I learned to program as a child in the 90’s back in the era when PCs came with sample games like QBASIC Nibbles, with included code for hobbyists and learners to play around with. It was sheer luck that this random interest of mine turned out to be a marketable, employable skill.

My personal story plays into the narrative of the driven young autodidact, usually male, usually socially awkward, who has that “genius” to be a “real programmer”, perhaps at the expense of other qualities. But this is not my take-away. Anyone can learn how to program, even if they don’t write a line of code – or even touch a computer – until arbitrarily late in life. And unlike other forms of math and logic, it is accessible even to young children, and should be taught in schools alongside other subjects.

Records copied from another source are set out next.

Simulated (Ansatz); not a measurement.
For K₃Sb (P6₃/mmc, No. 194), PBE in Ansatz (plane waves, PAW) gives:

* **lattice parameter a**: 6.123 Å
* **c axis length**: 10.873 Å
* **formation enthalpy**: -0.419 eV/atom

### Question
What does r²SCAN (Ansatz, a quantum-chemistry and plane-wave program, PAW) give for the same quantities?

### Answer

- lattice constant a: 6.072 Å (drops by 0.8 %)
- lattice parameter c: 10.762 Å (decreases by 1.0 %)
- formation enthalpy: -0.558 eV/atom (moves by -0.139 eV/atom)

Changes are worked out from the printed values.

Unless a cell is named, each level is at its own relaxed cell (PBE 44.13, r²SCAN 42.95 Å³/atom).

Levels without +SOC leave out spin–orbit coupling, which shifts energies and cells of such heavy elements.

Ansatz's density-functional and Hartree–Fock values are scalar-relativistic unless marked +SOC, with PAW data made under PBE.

I was very fortunate that my uncle and godfather encouraged me in programming from an early age, and also got me into Linux and open source software. I quickly developed an interest in operating systems and systems programming, running FreeBSD and trying to learn the Unix systems call API and the differences between the Unix flavors. I still feel most at home in systems programming languages, such as C; C++; and in our modern era, Rust (but more on that later).

After an embarrassing period where I got deeply into dynamically-typed OOP, Smalltalk, and Objective-C, I was introduced to functional programming and static typing at my university’s functional programming course (then called CS312 and in SML), and I quickly understood the benefits. My friends soon introduced me to Haskell, which I digested with enthusiasm. It is still my favorite GC’d language and applications programming language.

My career proceeded in the C++, systems side of things, as I worked as a low-latency programmer and later as an instructor at Tower Research Capital, but I never forgot my affection for Haskell and powerful static type systems. I excitedly embraced “modern C++” and C++11, and tried my best to use C++’s features to maximize safety and expressiveness.

My favorite part of my job at Tower was when I ran the technical training course for new programming hires, which I did for multiple iterations of that course. I covered topics like C++ template metaprogramming, network protocol design, and low-latency coding techniques. I really enjoyed instruction and got really good at explaining things and leading classes. I really miss teaching.

After Tower, I wanted to avoid finance and low-latency programming altogether, and took a job at Obsidian, one of the largest Haskell consultancy shops, to work on a mix of embedded C projects and Haskell projects in Reflex, Obsidian’s open-source framework for “Functional-Reactive Programming,” a revolutionary up-and-coming paradigm for GUI programming.

But my interests in strong typing and in systems programming could not fully be reconciled until I joined Savant Power, and discovered Rust. As I learned more about Rust, it overcame my initial skepticism, and it became clear to me that Rust was finally achieving what modern C++ had been striving for for so long: A high-performance systems programming language that was also type-safe, ergonomic, and composable.

And that is where I stand to this day: I believe that Rust is C++ done right.